When you’re sitting on the bus, travelling the highways between Jasper and Whitecourt, followed by Whitecourt and Fort Saskatchewan, then back to Jasper, you have piles of time to reflect on hockey.
And it’s a good thing, because there was a lot to reflect upon following Jasper’s two road games last weekend.
Saturday against Whitecourt, the Bearcats were reflecting on the last time they played against the Wolverines, almost exactly a month ago when Jasper built a healthy 3–0 lead in the early going, before taking the foot off the gas pedal and finally sneaking away with a 6–4 victory after 60 minutes.
As if history was going to repeat itself, Jasper fought to another 3–0 lead after 20 minutes with two goals by hard working forward Hunter Zenner and a hash-marks slapper that seemed to go through the Whitecourt netminder by Elvis Gorontzy-Slack.

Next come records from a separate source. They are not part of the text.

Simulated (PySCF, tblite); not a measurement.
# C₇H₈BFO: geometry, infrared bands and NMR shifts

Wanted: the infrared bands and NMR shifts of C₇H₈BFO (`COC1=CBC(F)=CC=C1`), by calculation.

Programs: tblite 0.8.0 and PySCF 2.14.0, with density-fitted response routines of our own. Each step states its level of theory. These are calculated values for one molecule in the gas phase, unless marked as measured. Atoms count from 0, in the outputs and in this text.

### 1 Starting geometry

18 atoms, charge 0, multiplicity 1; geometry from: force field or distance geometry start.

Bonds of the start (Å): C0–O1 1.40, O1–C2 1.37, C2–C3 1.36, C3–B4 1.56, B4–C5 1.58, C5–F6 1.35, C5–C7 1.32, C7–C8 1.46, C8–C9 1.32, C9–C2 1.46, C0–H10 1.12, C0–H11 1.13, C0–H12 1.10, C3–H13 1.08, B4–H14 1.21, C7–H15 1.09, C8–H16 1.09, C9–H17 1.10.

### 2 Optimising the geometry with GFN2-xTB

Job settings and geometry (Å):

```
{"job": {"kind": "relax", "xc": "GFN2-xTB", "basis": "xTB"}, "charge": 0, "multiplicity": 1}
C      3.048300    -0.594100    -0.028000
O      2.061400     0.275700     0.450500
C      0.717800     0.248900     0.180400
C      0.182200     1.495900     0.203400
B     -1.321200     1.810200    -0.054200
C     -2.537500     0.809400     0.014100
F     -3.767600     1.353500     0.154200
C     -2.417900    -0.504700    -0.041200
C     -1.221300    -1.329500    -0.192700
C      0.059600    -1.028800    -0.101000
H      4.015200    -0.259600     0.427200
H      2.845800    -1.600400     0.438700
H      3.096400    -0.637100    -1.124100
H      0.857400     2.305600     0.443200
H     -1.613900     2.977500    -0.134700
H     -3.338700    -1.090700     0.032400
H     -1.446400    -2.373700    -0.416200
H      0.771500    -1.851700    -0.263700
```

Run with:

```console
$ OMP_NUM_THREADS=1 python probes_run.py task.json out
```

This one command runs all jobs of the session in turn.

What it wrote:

But this time Jasper did not let up. Goaltenders Duncan McLeod and Severin Golla kept a clean slate, as they shared duties between the pipes, while the Jasper forwards kept applying the pressure.
Rhys Malcolm and Eric MacMahon each scored in the second, while Zenner completed his hat trick in the third to give the Bearcats a six nothing victory.
McLeod hasn’t let in a goal in his last five periods of play.
The pace was dramatically different on Sunday against the Fort Saskatchewan Rangers in Bruderheim (home of a famous meteorite strike in 1960!). The Rangers are a quick passing physical team that aggressively gain the zone and drive to the net. And while the Sunday games on weekend road trips can be sloppy, the Bearcats did not succumb, rising to the challenge against a team that didn’t give them piles of time with the puck.
Cooper Hilworth, who was uncharacteristically held off the scoresheet the day before, struck first and second. Both came in the first period, the second on a power play with a perfectly placed shot that the Fort Saskatchewan netminder never saw. Malcolm gave Jasper a 3–0 lead before the end of the first, driving through the slot and shooting high against the flow.
Golla was sharp in net, stymying the Ranger snipers who outshot the Bearcats, but could not score.
In the second period, the scoring pace for Jasper slowed as the Rangers pressed, testing Jasper’s netminder. A player short on this road trip, with Troy Jackson sidelined with the flu, Coach Gary Hilworth moved Drew Tank to forward and rolled a three man defensive rotation of Matthew Park, Magnus Stenlund and Tyler Carlton. They were simply outstanding, but tired under the pressure, and by the time the second period buzzer had sounded, Fort Saskatchewan had clawed back with four goals of their own.
Jasper scored twice in the second, Malcolm’s second, a sweet backhander top shelf after out-racing Fort Saskatchewan to a loose puck in the neutral zone, and a point shot from Park that deflected through the Rangers D before hitting the back of the net.
The score was 5–4 at the end of two periods.
Then came gut check time in the third. Jasper needed to reach deep and find the jam to keep ahead of the relentless Rangers. Hilworth regained Jasper’s two goal cushion six minutes into the third, and McLeod had clearly found his legs, making some key stops between the pipes. The Rangers clawed back to within one goal on a five on three power play, but Jasper, led by a very solid defensive showing by Park, held on for a 6–5 victory.
Without a doubt, this was the Bearcats’ most complete game of the season, giving them plenty to celebrate on the bus trip home.
The bantams board that bus again next weekend for a swing through Devon and Drayton Valley.